Vietnam’s Ministry of Finance is preparing to introduce a tax framework aligning cryptocurrency transactions with securities trading. A draft policy proposes a 0.1% personal income tax on individual crypto transfers made through licensed service providers.

This structure mirrors the levy currently applied to stock trades within the country. The draft circular classifies crypto trading as exempt from value-added tax, applying the turnover-based tax to investors regardless of residency.

Company profits from crypto transfers would face a 20% corporate income tax. Institutional investors would calculate this tax after deducting purchase costs and related expenses.

Authorities have formally defined crypto assets as digital assets relying on cryptographic technologies. This definition is part of establishing a regulated market under a five-year pilot program that launched in September 2025.

Firms seeking to operate a digital asset exchange would need charter capital of at least 10 trillion Vietnamese dong, or about $408 million. This threshold is higher than that for commercial banks and would permit foreign ownership capped at 49%.

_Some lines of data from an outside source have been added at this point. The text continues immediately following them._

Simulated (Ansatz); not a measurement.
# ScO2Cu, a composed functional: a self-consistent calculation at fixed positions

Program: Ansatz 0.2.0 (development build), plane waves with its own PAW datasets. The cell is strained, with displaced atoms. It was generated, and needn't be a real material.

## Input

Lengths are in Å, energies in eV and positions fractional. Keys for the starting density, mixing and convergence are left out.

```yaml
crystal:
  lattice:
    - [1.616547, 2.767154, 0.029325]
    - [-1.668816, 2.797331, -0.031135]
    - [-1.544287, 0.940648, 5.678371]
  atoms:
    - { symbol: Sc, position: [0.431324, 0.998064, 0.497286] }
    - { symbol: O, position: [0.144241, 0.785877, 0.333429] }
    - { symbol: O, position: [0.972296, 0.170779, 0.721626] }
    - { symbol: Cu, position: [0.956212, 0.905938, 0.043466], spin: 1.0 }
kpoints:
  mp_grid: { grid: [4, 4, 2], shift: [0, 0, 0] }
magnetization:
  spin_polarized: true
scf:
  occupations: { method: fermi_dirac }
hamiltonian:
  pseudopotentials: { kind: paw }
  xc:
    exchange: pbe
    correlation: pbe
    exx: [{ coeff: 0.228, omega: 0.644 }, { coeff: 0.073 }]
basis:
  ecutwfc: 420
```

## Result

The State Securities Commission of Vietnam (SSC) announced it began accepting license applications on January 20, 2026. This move formally launched the operational phase of the planned pilot program for a regulated crypto market.

No companies had applied to participate in the five-year crypto pilot when the Ministry of Finance confirmed the situation in October 2025. The high capital requirements and strict eligibility conditions were cited as primary barriers to entry.